April 17, 2024

Annual Way of the Cross Walk set for Good Friday

Mission Coalition has once again planned the annual Way of the Cross Walk on Friday (Good Friday) for residents to participate in the 14 stations of the cross during Easter weekend.

Starting at St. Stephen’s Episcopal Church, 223 E. Fourth St. N., at noon, “humanity” along with the cross will travel through seven centrally located churches experiencing two stations of the cross at each stop before concluding at the First Christian Church.

First Presbyterian Church, United Presbyterian Church, First United Methodist Church and Congregational United Church of Christ will host the remaining stops with volunteers from those churches and many more participating in the event.

Mission Coalition is a group of churches in the Newton area.

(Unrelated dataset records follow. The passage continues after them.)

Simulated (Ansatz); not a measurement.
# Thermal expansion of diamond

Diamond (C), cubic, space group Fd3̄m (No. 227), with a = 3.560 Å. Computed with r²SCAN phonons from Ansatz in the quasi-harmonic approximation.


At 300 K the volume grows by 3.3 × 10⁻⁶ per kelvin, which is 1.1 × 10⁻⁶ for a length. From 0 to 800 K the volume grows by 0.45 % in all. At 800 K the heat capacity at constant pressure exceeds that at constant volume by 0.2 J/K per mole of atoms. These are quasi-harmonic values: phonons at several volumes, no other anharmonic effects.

“We try to do things to serve the community and worship God. Newton is in a unique situation of having a concentration of churches right there close together. It makes it easy to do cooperative things. It became fairly easy to adapt the 14 stations of the cross in the traditional Catholic churches process to the seven churches that are collected close together,” event organizer Linda Curtis-Stolper said. “We do two stations at each church, and it is a wonderful way to take some time to think about what it is that happened on Good Friday and about the walk that Jesus took for all of us.”

The event starts at St. Stephen’s with an introductory reading along with the first two stops followed by a prayer and song before following the cross to the next church. Anyone is invited to participate and the group recognizes that people may have to work and attend at various times.

“We understand that there are going to be some people that get there late and some people that are going to have to leave early, and that is absolutely OK,” Curtis-Stolper said.

The program that is being used is adapted from Clarence Enzler’s “Everyman’s Way of the Cross.” Curtis-Stolper said that idea behind the journey came from followers original pilgrimages to Jerusalem.

“The idea of the way of the cross came from the middle ages and people wanting to make pilgrimages for worship purposes. There aren’t that many people that were able to go to Jerusalem and follow the actual footsteps,” Curtis-Stopler said. “The Franciscans in the 1300s kind of formalized the stops that people could do in Jerusalem. As the order grew they started developing alternate paths that people could follow if they couldn’t go to Jerusalem. That is where the station of the cross came into the Catholic churches.”

Curtis-Stopler said in 1991 Pope John Paul II came up with a different set of 14 stations called the scriptural way of the cross which are all based on scripture. She is currently working on developing a booklet based on the scriptural way to hopefully be used in the future.